She also cited Freeman and Moss’ concerns that “Giuliani has numerous and mounting debts” but indicated she was skeptical that he is as broke as he has portrayed himself to be because of his “persistent refusal” to turn over his financial information.
“Such claims of Giuliani’s ‘financial difficulties’—no matter how many times repeated or publicly disseminated and duly reported in the media—are difficult to square with the fact that Giuliani affords a spokesperson, who accompanied him daily to trial,” Howell noted, and “Giuliani has failed to show that he cannot pay the [amount] he owes.”
Giuliani’s spokesperson did not immediately respond to a request for comment on the ruling.
Giuliani has called the size of the verdict “absurd.”
In her order Wednesday, Howell wrote that she did not consider the amount excessive.
“The amount of compensatory damages for defamation awarded by the jury was nearly $10,000,000 less than the amount requested by plaintiffs for reputational harm,” she noted, while also pointing out the jury’s $75 million award for punitive damages was much less than it could have been.

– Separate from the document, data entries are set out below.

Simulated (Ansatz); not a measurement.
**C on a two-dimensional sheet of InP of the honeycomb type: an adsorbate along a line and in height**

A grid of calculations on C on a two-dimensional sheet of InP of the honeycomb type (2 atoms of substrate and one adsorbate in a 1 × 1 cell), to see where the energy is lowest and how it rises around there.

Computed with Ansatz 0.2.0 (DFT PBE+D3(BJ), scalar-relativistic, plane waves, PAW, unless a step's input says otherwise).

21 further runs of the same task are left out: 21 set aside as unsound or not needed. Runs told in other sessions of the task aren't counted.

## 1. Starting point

It was roughly the same total amount the pair had been awarded for reputational and emotional harm, and the jury had been instructed that it could multiply that amount by four if it thought it was necessary, Howell pointed out.
Giuliani still can appeal the judgment but would need to post a bond of the full amount owed to Freeman and Moss — $146 million. If he cannot put up a bond of that amount, he would have to persuade Howell to waive or lower the bond.